The Gartner Group is a major source on information on y2k. It is the source of the familiar estimate of repair costs, $300 billion to $600 billion.
In this March 13, 1997 document on the domino effect, the authors warn: "What has not been explored, if the projections prove to be anywhere accurate, is the impact of the year 2000 on the global economy. In reality, all businesses are in a fragile state of balance, each depending on the other for stability."
They avoid discussing the details of this crucial issue. Given the magnitude of the effects of such things as a banking failure or power grid failure, I can hardly blame them. Instead, they discuss how the bad data in a firm's information system can corrupt the entire system. The bad information creates a cascading series of failures that can lead to institutional paralysis: a shut-down.
They do offer this estimate: half of all businesses and governments will have year 2000 problems. They predict that "a significant portion of them will face the scenario described above. Some may go out of business, or in the case of governments, have difficulty collecting taxes or writing checks."
They do not state the obvious: if the banks shut down, just about every business on earth will go out of business, and no government will be able to write checks. Not many of them will be able to survive if taxpayers can't write checks.
If the national power grid goes down, it will be even worse.
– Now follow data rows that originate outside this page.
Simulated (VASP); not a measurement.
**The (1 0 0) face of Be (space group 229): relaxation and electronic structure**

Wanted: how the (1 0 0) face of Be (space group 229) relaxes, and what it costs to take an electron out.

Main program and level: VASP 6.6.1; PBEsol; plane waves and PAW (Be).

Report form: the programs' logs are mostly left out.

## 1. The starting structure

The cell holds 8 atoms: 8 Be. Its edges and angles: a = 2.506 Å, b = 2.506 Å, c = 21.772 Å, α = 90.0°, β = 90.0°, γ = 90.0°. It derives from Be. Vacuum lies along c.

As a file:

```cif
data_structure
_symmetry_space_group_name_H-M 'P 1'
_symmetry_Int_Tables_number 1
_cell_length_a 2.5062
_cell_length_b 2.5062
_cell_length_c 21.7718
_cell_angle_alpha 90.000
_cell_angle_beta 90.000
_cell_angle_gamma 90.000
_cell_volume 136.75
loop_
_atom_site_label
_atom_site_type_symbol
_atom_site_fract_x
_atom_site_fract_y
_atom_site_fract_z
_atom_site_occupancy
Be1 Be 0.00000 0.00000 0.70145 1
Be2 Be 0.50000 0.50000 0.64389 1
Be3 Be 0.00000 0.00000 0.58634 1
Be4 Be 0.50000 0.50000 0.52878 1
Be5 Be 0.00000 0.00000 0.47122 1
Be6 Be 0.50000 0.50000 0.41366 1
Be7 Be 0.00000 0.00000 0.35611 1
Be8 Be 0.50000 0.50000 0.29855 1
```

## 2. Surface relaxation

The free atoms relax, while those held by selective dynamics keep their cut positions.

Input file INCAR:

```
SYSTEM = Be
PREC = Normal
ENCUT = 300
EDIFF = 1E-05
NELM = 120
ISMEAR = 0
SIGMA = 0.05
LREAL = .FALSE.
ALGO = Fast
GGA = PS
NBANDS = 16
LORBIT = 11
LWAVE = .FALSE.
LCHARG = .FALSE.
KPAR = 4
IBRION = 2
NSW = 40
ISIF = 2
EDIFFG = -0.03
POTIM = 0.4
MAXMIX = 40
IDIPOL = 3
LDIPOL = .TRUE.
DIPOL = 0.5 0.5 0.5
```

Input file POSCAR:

Here is how the authors put it: The extent of the disruption is obviously dependent on the number of organizations that have reached the overload point."
I hate that word, "overload." It makes me think, "power grid." If a nation's power grid goes down, approximately 99% of its organizations are at risk. The mail exceptions are criminal syndicates and churches. The criminal syndicates have guns, and the churches have debts on buildings that only churches would want to own. The criminals will keep their guns; the churches will escape their debts.